Compare row with row_s1

shubh · May 3, 2021, 4:39pm

Hi Knime experts,
I am new to knime. Kindly show me the correct path to achieve below -
C1 C2 C3 C4 C5 sys1_amt sys2_amt amt_diff
R1 a b c d e 0 100 100
R2 w x y z v 120 120 0
R3 a f c d e 100 0 -100
R4 j k l m n 400 400 0

There is an attribute swing in rows R1 and R3. I want to generate an automated comment saying - “Swing” in row 1 and 3
I used the below nodes combination -
Dataset → Table Row To Variable Loop start–> column Expression → Loop End

Column Expression logic -
column_val = column(amt_diff)
var_val = variable("amt_diff)*-1
observation = “”

if(column_val == var_val)
observation = observation + “Swing”

This is giving me the output but the output is again getting overwritten by the next iteration.

Kindly help.

takbb · May 3, 2021, 5:20pm

Hi @shubh , I’m not quite sure I understand your requirement. When you say there is a swing in row1 and row3, do you mean the sys1_amt and sys2_amt change?

You also want it to say “Swing” if column_val == var_val, but from what I see in your earlier logic, column_val will always be the same as (var_val * -1). Can you please explain for me, as I must be misunderstanding.

Can you show what you expect the output to be for your table (maybe upload your original table, and expected output as a spreadsheet, or possibly the workflow you have so far, to make it easier for people to assist). thanks

shubh · May 3, 2021, 5:26pm

HI @takbb
Thank you for the reply.

In rows 1 and 3, one column value is different i.e b vs f (Column 2). So, if we replace b with f or vice versa. In both systems, the amount will be equal against the same group of values. I want to identify such rows and put a comment - “swing”. But in my current test workflow, it is getting overwritten by the next iteration.
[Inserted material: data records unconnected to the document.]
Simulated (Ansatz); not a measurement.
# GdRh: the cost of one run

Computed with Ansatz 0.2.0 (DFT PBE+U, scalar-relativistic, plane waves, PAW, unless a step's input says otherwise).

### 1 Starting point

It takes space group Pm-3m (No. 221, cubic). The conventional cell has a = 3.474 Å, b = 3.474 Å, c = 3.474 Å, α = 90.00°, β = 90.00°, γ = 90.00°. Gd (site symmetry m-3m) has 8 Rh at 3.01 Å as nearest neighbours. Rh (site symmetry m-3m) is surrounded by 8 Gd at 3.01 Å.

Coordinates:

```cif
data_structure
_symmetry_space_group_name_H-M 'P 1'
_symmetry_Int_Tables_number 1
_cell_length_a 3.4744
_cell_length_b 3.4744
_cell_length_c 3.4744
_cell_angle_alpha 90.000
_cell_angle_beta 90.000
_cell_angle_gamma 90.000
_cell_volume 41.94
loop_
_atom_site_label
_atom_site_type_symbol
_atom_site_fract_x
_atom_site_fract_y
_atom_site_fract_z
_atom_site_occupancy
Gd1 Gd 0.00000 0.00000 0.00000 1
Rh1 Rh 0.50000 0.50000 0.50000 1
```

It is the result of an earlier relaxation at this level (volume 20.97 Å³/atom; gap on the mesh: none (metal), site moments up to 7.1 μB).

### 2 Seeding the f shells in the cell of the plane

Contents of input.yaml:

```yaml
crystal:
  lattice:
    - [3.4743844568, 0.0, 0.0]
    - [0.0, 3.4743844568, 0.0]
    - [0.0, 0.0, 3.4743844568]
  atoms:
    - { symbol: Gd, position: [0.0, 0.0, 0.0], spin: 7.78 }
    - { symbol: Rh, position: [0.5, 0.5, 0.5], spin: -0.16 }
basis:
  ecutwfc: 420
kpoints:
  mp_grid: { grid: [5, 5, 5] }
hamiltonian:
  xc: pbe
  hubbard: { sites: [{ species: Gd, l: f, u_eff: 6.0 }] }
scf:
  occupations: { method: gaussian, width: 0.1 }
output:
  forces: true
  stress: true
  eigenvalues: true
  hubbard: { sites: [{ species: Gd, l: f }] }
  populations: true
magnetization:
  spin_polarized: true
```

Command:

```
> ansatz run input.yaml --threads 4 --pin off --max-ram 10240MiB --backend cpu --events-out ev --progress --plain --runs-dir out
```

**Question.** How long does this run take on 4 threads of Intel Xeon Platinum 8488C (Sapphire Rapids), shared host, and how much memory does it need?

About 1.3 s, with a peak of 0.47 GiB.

takbb · May 3, 2021, 5:30pm

Ok, so what are your rules in terms of comparing rows? Are you comparing every row with every subsequent row, and do you only note “swing” when it is a single attribute change, or can there be more than one attribute change (and how many differences are permissible before it is considered to be a completely different row?)

shubh · May 3, 2021, 5:37pm

Sorry, I am very new to knime but Idea is -

Find another row if amount difference is equal and opposite ( x and -x)
for the identified pair of rows, compare each column value between each other. there can be all key swing i.e every column value can be different

I tried using Table data to Variable node but it will only compare first row with all rows in table (atleast it is what I saw ). If I can somehow increment the variable to next row, I can use that also.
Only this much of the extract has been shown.